HOW TO WIN AN ARGUMENT
or Can we defend values?
Note: This writing comes off very pedantic, like I'm standing on high and telling you "this is how you should do things." I am aware of that, and I don't mean for it to come off as such, but I'm still trying to "find my voice," so to speak, so this is how I'm writing now. I'm sure at some point in the future I will revisit this topic, and it will be written better than it currently is. The idea is there, I'm saying what I want to say, just not how I want to say it. My apologies. - Nimh
Whenever you start an argument about something, listen very carefully to the way the individual constructs their argument, or in life generally, listen to what they're saying. When people say anything, hidden under the surface of what they're saying are going to be several underlying assumptions. An argument is constructed overlying several assumptions that are implicit in the statement, and the key to breaking down an argument (or understand what someone is ACTUALLY saying) is to understand what their assumptions are, and then decide for yourself whether those assumptions are valid or not. For example, regarding homosexuality:
Homosexuality is wrong because it is unnatural.
There are several assumptions implicit in this statement. First, that homosexuality is unnatural. A first step of response may be to argue about what defines "natural." You could point that homosexuality occurs in nature, and that animals engage in it all the time. There was an article I read recently about penguins at a zoo being engaged in a homosexual relationship. Second, that if it is natural, it is right. We could then ask if they would throw out all the technology they have because it is unnatural, assuming we'd define "natural" to mean something that would exclude technology and homosexuality. Lastly, you could then ask if it making it wrong means you shouldn't do it (although that assumption isn't implicit in the statement). You might be able to conjure up a few scenarios where no one gets hurt by doing what both of you agree is "wrong."
I want to go back to the second assumption (if it is natural, it is right, and vice versa). This is the underlying value in the statement. The first assumption is merely the result of a definition. It's rather objective, once you've defined your terms. However, once you move past that, you move into the rather shaky area of arguing values. How does one defend or attack values?
Well, if you're God-fearing, or your opponent is God-fearing, the argument is over. My belief is that there is no "all-seeing eye" that dictates its values to us and tells us how to live. People who believe that or claim that are misguided, in my humble opinion, and by doing so, they aren't taking the time to sit and decide for themselves what is really important. The only thing I believe we can claim is that the universe values all things equally. This idea is rather Buddhist in nature, but I'm not a Buddhist, nor do I really know that much about it. This is from my own experience. But where do you build a moral basis from that?

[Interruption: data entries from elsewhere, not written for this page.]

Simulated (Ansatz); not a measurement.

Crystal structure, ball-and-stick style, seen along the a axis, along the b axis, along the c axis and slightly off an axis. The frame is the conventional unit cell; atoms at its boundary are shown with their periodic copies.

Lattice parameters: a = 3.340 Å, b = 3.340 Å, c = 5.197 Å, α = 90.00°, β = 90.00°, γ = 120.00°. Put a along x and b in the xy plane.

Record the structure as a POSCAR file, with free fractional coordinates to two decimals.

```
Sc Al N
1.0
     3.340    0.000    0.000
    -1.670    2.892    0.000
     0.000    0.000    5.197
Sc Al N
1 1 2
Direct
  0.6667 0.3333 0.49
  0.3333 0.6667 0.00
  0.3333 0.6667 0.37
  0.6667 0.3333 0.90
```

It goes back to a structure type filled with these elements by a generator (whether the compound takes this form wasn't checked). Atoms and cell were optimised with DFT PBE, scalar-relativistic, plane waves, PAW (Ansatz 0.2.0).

Philosophical (or really, any) arguments seems to bottom out at some difference of an underlying assumption. For example, I had an argument regarding sex and abortion, and our argument bottomed out, conceptually, how much personal responsibility a person should take for something occurring that has a very low percentage of happening, or how far into the future someone should be responsible for their decisions? Any decision to do anything has to be built up some from underlying assumptions, and lays the foundation for your entire life philosophy. So if we assume that the universe has no values, where do we begin? To truly begin, you need to identify your underlying assumptions of "how the world works", and set them aside. They may be useful later, but to start off, you need to eliminate them so you can look at them from an outside perspective, scrutinizing them, and truly deciding for yourself which are important and why.
But before that, how do we build a method for dealing with morality? We have to start somewhere, and build up. This is the problem I came upon and stumbled over several times before deciding what suits me. To give an example of what I mean by building a morality, I'll explain the thought process that went through my head as I tried to build my own.
When I began, I had a few things that I believed that I needed to be consistent. I believe, for example, that our fundamental relationship with the natural world is failing/flawed. So the next step was to figure out why. What is going on in our morality that would make what we're doing to the environment wrong?
I started with the idea that we're exploiting the natural world for our own benefit without benefiting the natural world at the same time. Whenever anything in the natural world works within its environment, it achieves a natural equilibrium with the surrounding habitat. (Yes, this sounds like The Matrix. Agent Smith is the man. Deal with it.) The species as a whole does its part to maintain itself, and the environment naturally corrects when things get out of balance. We've reached a point where we've so exploited the natural world that the natural world cannot self-correct. We are taking without giving back to the world around us. It was this realization that began to form the basis for my morality: anything that happens has to be mutually beneficial for those involved.
Obviously, anyone else can look at the natural world and pull a completely different morality from it. I feel comfortable with this idea because almost merely because I feel its a valid deduction, given what I see about our relationship to nature. However, that is the underlying assumption I use to try and build my morality.
By deciding on one underlying assumption upon which to build a morality, I hope to make what I feel is moral internally consistent, so I'm not unfairly applying different ideas to different situations, but ultimately, underlying all of it, I have to look at what is beneficial for those involved, and that's what I would like to choose as "right." What is "right" is really only relevant to the underlying assumptions of your world, your reality.
Most arguments will bottom out at certain assumptions, like my other assumption that people are responsible long-term for the results of their actions. The only way to really undermine these assumptions is to draw out their implications through analogy or "reductio ad absurdum." Or maybe try and get at other ideas and thoughts that they have, and point out internal contradictions. These are all rather weak techniques unfortunately, and if the person you're arguing with has pondered his or her set of ideas, you may find yourself hitting a brick wall. However, the initial idea of breaking down what assumptions they're working with and deciding if they make sense is the best way to proceed when making an argument.
(As an aside, as you're trying to break down an argument to its fundamental assumptions, give away as little of your own position and assumptions as possible. The less your opponent has to work with, the better position you are in. You can also seek to redefine the debate so that you're working with material that suits your argument. These are both useful debate tactics. However, the purpose of this was to ponder what underlying assumptions are useful or "true", in some sense of the word, and to talk about how I built my morality.)